Reasons I adore the KJV #10: It’s an actual book

One of the reasons I adore the KJV is because it is an actual book.

I realize that sounds like a strange thing to say, so let me explain.

It stands to reason that when we talk of the Bible, we mean a book. An actual book that you can hold in your hands. In fact, the Bible has often been referred to as The Book. 

I mean, anytime we talk about any other book by any other author, we mean an actual book, right?

We don’t have multiple versions of that book lying around with different words that the author forgot to include. I can’t pick up multiple versions of East of Eden, or have a conversation with someone about what words Shakespeare really meant to say.

In this day and age, any work that is complete is presented in the form of an actual book. 

That you can hold in your hands.

That is unique from all other actual books.

Every word of God is pure. And preserved.

The Bible says that every word of God is pure. That all Scripture is inspired by God. That God himself will preserve his words.

“The words of the Lord are pure words: as silver tried in a furnace of earth, purified seven times. Thou shalt keep them, O Lord, thou shalt preserve them from this generation for ever.”

—Psalm 12:6-7

If what God says is true, then those pure, inspired words must be preserved and exist somewhere today. Not in past (another word for “in the originals”), but for every generation, including ours today.

By faith, I believe God has preserved his words, his actual words, just as he promised.

Also by faith, I believe I can find them in one book — and that book today in English is the King James Bible.

Why is it important to have all the words in a single book?
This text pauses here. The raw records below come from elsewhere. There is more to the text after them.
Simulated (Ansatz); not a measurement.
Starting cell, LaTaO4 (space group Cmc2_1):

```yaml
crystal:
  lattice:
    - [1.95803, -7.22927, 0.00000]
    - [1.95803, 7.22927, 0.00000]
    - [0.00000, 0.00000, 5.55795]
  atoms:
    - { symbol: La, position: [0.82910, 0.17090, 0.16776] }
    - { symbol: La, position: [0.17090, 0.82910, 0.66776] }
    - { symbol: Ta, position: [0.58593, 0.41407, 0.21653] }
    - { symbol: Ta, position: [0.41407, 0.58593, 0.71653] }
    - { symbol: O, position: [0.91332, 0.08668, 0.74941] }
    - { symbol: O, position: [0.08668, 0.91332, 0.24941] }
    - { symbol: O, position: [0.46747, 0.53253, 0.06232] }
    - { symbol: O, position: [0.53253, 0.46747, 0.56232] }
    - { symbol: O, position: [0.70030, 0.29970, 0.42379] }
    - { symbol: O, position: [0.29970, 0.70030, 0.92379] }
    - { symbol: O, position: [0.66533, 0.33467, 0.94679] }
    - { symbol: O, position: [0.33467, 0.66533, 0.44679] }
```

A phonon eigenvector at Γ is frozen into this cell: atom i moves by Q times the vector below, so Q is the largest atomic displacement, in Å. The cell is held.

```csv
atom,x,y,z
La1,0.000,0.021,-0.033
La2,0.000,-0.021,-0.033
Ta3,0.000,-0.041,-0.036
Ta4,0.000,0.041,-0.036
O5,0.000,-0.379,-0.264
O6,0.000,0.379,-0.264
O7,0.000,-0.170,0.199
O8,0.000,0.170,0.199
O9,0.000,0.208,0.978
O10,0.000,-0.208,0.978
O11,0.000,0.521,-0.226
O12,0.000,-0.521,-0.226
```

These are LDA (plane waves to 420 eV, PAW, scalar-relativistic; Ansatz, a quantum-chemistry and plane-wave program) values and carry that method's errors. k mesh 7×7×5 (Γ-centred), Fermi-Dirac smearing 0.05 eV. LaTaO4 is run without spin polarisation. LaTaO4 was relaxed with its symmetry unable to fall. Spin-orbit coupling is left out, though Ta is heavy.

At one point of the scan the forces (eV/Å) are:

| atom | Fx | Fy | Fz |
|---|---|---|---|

Here are some of the questions I asked in order to get to that answer:

  • If the words are scattered throughout multiple books, then that must mean I have to read multiple versions of the Bible to find them, and then that I have to decide myself which ones are his. That actually puts me in the position of playing God, of being the final judge and authority as to which words are his words. I don’t know about you, but I don’t want that kind of responsibility!
  • If God’s words existed “in the originals” but we no longer have them today (as the textual critics claim), then I can’t trust the words I have in my hand to be the very words of God. And if I want to know what God’s actual words are, then I’d better get busy right now on a lifelong search to find the words that existed only at one point in time before God somehow “lost” them. Or I can trust the experts that say they’ll just keep translating versions because with every translation we are getting closer to knowing what God actually said?
  • If I need to pore over two, three, or more versions of the Bible to decide which one is closest to what I think God really meant, I am not being a good steward of the time God has given me. I’m pretty sure God would rather have me know his word is true so that I can get busy obeying it.
  • If the meaning behind God’s words is only evident in the original languages, that means one of two things. Either God expects every believer to become fluent in Hebrew and Greek. Or else he wants us to rely on the a higher class of priestly scholars to inform us what those words “actually mean.” How then can I be a Berean and searching the Scriptures daily to see “whether those things were so”? I would still have to rely on someone else (a pastor or priest, a concordance, or a Greek scholar) to know for sure if I got the meaning right.
  • If I’m poor and can’t afford to buy all the different versions of the Bible, shouldn’t I still be able to own just one book — and trust with confidence that it contains each and every one of God’s pure words?
  • If God wants me to have his words, his actual words, wouldn’t he put them in one place where I can find them? Does he love me in spite of my frailty and lack of understanding about him? And because he knows I so need him, does he want me to know him by his Word? Then why would he hide it from me? Just as he gave me the gift of salvation through one Saviour, Jesus Christ, the Word made flesh in one person, so has he given me the gift of his written Word in one book I can read and trust.
  • Is “the Bible” only a nebulous term that refers to a mixture of the words found in the over 100 translations floating around today? If we aren’t sure which of the books contain the pure words … or even which words are pure … how can we know if we have them all?
  • What if we find a translation that is marketed as “the best” and “the truest to the originals,” only to find, five years from now, that the publisher has made some changes and claims the newer version is actually now better than the version you had before? (Wasn’t it perfect before?) What if what the Bible colleges and seminaries and publishers are right — that we can’t actually get our hands on God’s Words because they were inspired only in the “original manuscripts,” which do not in fact exist anywhere today? If those things were true, then it would mean God expects impossible obedience from us, telling us we need to live “by every word of God,” but then not providing us with every word. 

Here’s another question:

Do you think God decided that the only way we could truly know him was by having to learn Hebrew and Greek?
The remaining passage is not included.